Let’s talk about devotion, dear reader. Not the quiet, prayer-hands kind, but the type of all-consuming, synapse-frying, 20-year obsession that births a legend. Today we raise a glass – probably several, let’s be honest – to James Boswell, born on this day in 1740. He was the ultimate literary wingman, the patron saint of biographers, and a man whose personal journals read like a depraved field guide to 18th-century London.

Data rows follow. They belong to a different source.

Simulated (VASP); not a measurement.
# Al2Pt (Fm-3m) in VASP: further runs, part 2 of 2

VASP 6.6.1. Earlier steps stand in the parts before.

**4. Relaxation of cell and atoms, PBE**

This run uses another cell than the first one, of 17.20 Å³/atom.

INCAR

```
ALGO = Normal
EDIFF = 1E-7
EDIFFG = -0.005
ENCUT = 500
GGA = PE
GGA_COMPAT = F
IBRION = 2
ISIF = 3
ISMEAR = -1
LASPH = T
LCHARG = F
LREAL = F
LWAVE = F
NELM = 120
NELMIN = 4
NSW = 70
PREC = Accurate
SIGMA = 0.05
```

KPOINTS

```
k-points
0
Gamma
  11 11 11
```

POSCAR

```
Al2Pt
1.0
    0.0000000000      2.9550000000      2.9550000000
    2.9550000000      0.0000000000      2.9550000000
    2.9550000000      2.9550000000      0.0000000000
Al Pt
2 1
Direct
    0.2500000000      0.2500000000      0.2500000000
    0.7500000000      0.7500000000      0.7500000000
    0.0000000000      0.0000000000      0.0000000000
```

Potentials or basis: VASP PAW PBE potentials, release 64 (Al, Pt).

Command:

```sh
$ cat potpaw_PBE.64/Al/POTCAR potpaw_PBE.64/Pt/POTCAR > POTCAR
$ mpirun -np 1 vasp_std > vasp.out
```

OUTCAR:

Imagine, if you will, dedicating your life to another human being. Not just as a friend, but as a kind of human recording device. For two decades, Boswell attached himself to the literary giant Samuel Johnson, like a barnacle with a notebook. Johnson was the great intellectual wolverine of his age, with a mind that was a cathedral of genius and whose social graces were more or less those of a cornered badger. And Boswell was right there, scribbling it all down. Every thunderous insult or pronouncement, every witty comeback, every depressive sigh. He stalked Johnson through taverns, print shops, and drawing rooms, his pen (well, quill) flying, capturing the man in all his flawed, human glory.
The result was The Life of Samuel Johnson, LL.D., a book that mainlined Johnson’s life directly into readers’ veins. That biography and its detail rawness basically invented the form as we know it.
But when Boswell wasn’t chronicling Johnson’s genius, he was conducting his own frantic, balls-deep experiments in the human condition. His private journals, found long after his death, are a scandalous mess of high philosophy and low-life pursuits. Philosophical benders, existential crises, orgies, hangovers, and an almost heroic number of STDs. It’s the diary of a man wrestling with God and prostitutes, often in the same week, sometimes on the same night. The man had impressive appetites – for fame, for booze, for flesh, and for Life.
Whatever he did, he dove in headfirst. My favorite Boswell-Johnson moment was the two of them, deep in their cups, getting into a ferocious, slurring argument about the age-old philosophical question: if a tree falls in a forest and no one is around to hear it, does it make a sound. I’m confident I have drunkenly held forth on this exact questions many times, but, like most people would have, I’m sure, I have forgotten this drunken exchange by morning. Boswell went home and wrote it all down.
So cheers to James Boswell. He proved that sometimes the most important story you can tell is someone else’s, but that your own story – the really messy, chaotic part of it – is just as vital. Go read his work, dear reader. Let me know if you don’t think he makes our modern lives feel beige by comparison.